René Descartes by Web Master

Great Minds

René Descartes

René Descartes is considered the ‘Father of Modern Philosophy’. He was born in 1596 in a north-western French town called La Haye, which has since been renamed ‘Descartes’ in his honour. Descartes’ mother, Jeanne, died when he was still young. His father, a member of the Parliament of Brittany at Rennes, could not care for Descartes. He was raised instead by his grandparents. Descartes attended a Jesuit college where he studied Latin and Ancient Greek, classical poetry, philosophy and mathematics. Education in philosophy in the early 1600s meant a particular focus on the work of Aristotle.

Alongside Plato and Hegel, Descartes is considered a key philosopher in the intellectual history of the West. Like the other two, Descartes enacted a paradigm shift, a period, according to Thomas Kuhn, where one way of thinking is replaced by another. Indeed, nothing remained the same after he published Meditations on First Philosophy in 1641 and Principles of Philosophy in 1644. Up until then, Aristotelian philosophy had prevailed within European academia for centuries. But Descartes would go on to upend centuries-old Aristotelian theories and provide a new foundation for future philosophical inquiries. His aim was, in his words, “to destroy the principles of Aristotle” for good.

Aristotle and Thomas Aquinas taught that sense perception is the bedrock of our learning. There is no distinction between what is out there and what our minds perceive. This view suggests that scientific conclusions can be drawn from sensory experience based on absolute certainty of sense perception. But Descartes disagreed. If sense perception is the bedrock of our learning, then our imagination is not free. Instead, it is limited to and predicated upon things outside. He questioned if material reality, empirical data, or, say, a fact can truly communicate the full truth. What if things are not what they appear to be? What if one is mistaken in their perception of reality, as Descartes claimed he had been many times? He contends that we cannot take our experience as a reliable guide to how things truly are. He casts doubt on sense experience as a reliable measure for understanding reality.

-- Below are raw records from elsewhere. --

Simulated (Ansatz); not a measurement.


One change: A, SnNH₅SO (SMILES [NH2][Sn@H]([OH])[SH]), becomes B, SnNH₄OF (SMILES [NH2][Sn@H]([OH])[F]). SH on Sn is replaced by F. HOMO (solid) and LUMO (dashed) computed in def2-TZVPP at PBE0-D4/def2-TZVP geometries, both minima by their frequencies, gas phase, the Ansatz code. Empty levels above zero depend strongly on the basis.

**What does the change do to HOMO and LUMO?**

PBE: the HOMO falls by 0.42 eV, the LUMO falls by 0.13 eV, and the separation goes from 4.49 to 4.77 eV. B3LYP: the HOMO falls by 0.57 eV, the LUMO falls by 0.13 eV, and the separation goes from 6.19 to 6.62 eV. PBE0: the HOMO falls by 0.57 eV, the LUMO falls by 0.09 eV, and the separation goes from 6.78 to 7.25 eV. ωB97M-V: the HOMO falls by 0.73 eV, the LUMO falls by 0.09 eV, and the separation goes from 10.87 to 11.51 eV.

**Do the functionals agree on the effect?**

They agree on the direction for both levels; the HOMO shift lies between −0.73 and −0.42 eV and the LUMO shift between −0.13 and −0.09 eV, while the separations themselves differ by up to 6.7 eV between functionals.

Since Descartes can't trust and accept the ruling ideas about reality, he is determined to doubt everything. He uses doubt as a methodological tool to overcome all his doubts, stating that “Doubt is the origin of wisdom.” He taught that fidelity to truth is impossible until we learn to doubt: “If you would be a real seeker after truth, it is necessary that at least once in your life you doubt, as far as possible, all things.” Descartes doubts all things as deeply and as far as possible, including his existence. He mistrusts his senses. He supposes that an evil deceiver could easily render false propositions he is inclined to believe. Since everything seems to be doubtful, can he be certain of anything?

He can be. Descartes claimed that one thing he can be certain of, even under the conditions of doubt, is that if we are doubting, then we are thinking, and if we are thinking, then we must, without a shadow of doubt, exist. Descartes expressed his solution by saying: “cogito ergo sum” or “I think therefore I am”. From this, he concluded that our rational faculty guarantees at least one piece of true knowledge without any doubt: the perfect certainty of our existence. He favours rational faculty, including introspection and reflection, over sense-perception. For Descartes, truth neither derives from sensory information nor depends upon the reality of an external world but can only be accessible through our mind which he also called the soul or reason.